2 Timothy 3:16, Luke 1:1-4, 2 Peter 1:16
More Evidence Than Any Other Ancient Document
The Bible is not merely a religious text that asks to be believed on faith — it is a collection of historical documents whose reliability can be assessed by the same standards applied to any ancient literature. When those standards are applied, the results are striking.
The Manuscript Evidence
The reliability of an ancient text depends on how many manuscripts survive, how early the earliest manuscripts are, and how consistent the copies are with each other.
The New Testament is by far the best-attested document of the ancient world. Over 5,800 Greek manuscripts survive, along with more than 10,000 Latin manuscripts and tens of thousands in other languages — over 24,000 manuscript copies in total. The earliest fragments date to within decades of the originals. For comparison: Caesar's Gallic Wars survives in about 10 manuscripts, the earliest copied 900 years after Caesar's death. Nobody doubts Caesar's Gallic Wars.
The Old Testament is confirmed by the Dead Sea Scrolls (discovered 1947) — manuscripts a thousand years older than what was previously available, showing remarkable consistency with the received text.
Archaeological Confirmation
Archaeology has repeatedly confirmed the historical details of the biblical narratives. Places once dismissed as legendary — Nineveh, the Hittites, the pool of Bethesda, Pontius Pilate — have been confirmed by archaeological discovery. Not a single archaeological find has definitively contradicted a biblical claim, while hundreds of finds have confirmed details once doubted.

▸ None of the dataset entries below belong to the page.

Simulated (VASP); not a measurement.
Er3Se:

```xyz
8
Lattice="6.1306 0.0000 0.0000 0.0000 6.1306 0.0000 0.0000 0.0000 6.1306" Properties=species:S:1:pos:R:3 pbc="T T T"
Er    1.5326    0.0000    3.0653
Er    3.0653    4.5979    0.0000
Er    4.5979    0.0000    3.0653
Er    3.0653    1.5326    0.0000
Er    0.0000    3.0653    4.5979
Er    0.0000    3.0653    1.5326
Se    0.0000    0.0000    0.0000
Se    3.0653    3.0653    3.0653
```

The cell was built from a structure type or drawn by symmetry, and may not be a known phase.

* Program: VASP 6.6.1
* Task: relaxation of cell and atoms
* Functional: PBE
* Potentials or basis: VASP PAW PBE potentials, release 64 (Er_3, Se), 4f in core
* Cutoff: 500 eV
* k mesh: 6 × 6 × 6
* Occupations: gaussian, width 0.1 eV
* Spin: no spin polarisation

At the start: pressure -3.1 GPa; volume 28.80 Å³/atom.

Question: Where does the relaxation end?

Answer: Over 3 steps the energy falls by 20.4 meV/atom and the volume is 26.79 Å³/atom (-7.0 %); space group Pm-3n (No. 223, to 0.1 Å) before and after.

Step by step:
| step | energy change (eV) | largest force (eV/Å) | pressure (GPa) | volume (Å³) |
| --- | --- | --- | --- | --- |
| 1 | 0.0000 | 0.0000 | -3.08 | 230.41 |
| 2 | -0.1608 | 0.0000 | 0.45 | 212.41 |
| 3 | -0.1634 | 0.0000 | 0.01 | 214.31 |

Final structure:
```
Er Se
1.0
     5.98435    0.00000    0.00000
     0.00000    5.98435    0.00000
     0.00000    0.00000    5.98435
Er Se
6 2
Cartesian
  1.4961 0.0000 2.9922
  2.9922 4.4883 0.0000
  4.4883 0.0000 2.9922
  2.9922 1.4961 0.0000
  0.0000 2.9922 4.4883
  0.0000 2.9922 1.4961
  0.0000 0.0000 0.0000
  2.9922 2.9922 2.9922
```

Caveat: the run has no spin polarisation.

The Internal Coherence Test
The Bible was written over approximately 1,500 years by around 40 different authors in three languages across wildly different cultural contexts. Despite this, it maintains a coherent overarching narrative and consistent theological framework — a fact most naturally explained by a single divine Author working through the human authors.
The Enemies' Criterion
A reliable historical principle: details that the author would have been unlikely to invent are more likely to be historically accurate. The resurrection of Jesus was first announced by women (whose testimony carried no legal weight in first-century Judaism), the disciples were portrayed as repeatedly failing to understand Jesus, and the earliest preaching took place in Jerusalem where the tomb was — and the body was never produced. These details point toward historical reliability, not invention.